Getting students published gets professor published

October 12, 2008 | Leave a Comment

A communication professor who helped students earn bylines in a community newspaper will have his own work published in Grassroots Editor.

A journal article by Michael Ray Smith, professor of mass communication at Campbell University, is slated for publication in the fall by Grassroots Editor, a quarterly journal of the Institute of International Studies, Missouri Southern State University. Smith’s article, “Hyperlocalism and The Daily Record,” discusses the publishing strategy of local newspaperman Hoover Adams, founder of the The Daily Record of Dunn, N.C. Smith worked with publisher Bart Adams, Hoover’s son, to have students cover news that this community newspaper needed but sometimes lacked the personnel to do the hard work of newsgathering and reporting. The junior Adams assigned Smith and his students to cover community vignettes called “The Seven Questions.”

The Seven Questions

    To assist The Daily Record with its community coverage, Campbell University students were required to formulate questions based on research. They were taught to use a number of sources to prepare for an interview. For instance, students were required to do what is called a Lexis/Nexis search on Campbell’s database page to learn about the topic and to determine if any other journalists wrote about the source. In addition, students use the database Associations Unlimited to find an organization related to the topic. These non-profit organizations often can suggest experts that can provide vital information or statistics that help with the background of an article. Students routinely check more ordinary Internet sites including Google.

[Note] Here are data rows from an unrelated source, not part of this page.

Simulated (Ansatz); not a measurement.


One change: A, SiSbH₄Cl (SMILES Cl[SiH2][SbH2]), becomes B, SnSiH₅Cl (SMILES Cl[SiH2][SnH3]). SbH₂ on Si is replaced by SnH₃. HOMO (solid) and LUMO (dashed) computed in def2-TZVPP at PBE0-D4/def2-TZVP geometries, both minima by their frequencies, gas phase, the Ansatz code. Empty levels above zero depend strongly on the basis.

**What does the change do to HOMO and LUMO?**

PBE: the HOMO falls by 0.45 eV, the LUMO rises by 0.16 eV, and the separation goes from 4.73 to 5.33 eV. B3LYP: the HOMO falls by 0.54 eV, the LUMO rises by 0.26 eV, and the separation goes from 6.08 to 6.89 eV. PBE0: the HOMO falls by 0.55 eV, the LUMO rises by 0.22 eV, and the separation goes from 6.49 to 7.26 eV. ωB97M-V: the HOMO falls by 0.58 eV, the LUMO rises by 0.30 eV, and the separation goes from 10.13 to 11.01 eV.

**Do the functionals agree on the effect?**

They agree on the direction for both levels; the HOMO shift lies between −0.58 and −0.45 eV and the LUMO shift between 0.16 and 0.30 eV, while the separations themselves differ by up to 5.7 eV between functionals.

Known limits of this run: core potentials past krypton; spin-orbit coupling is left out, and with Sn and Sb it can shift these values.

Armed with prepared questions, a student was required to interview a subject and, if necessary, others to make the column successful. Students worked on their own to set up the interviews and take the photograph that could accompany the piece.

Benefits

The project proved beneficial on several levels. The students gained valuable experience, including solving the problem of working with a reticent source and time-scheduling issues. The articles were posted on Smith’s personal web site at www.featurewriting.net and the readers profited and continue to profit from an at-a-glance profile that allows an audience to peek into another’s person life. Finally, the newspaper profited by getting high-quality content and giving university writers a chance to showcase their work with a byline. The writers also had to take publishable photographs, an additional hurdle that helped these wordsmiths prepare to successfully transition into entry-level journalism positions at community newspapers.

Smith’s work was funded, in part, through a summer research grant from the office of Dr. Dwaine Greene, vice president for Academic Affairs and Provost at Campbell University, and the office of Dr. Mark Hammond, dean of the College of Arts and Sciences.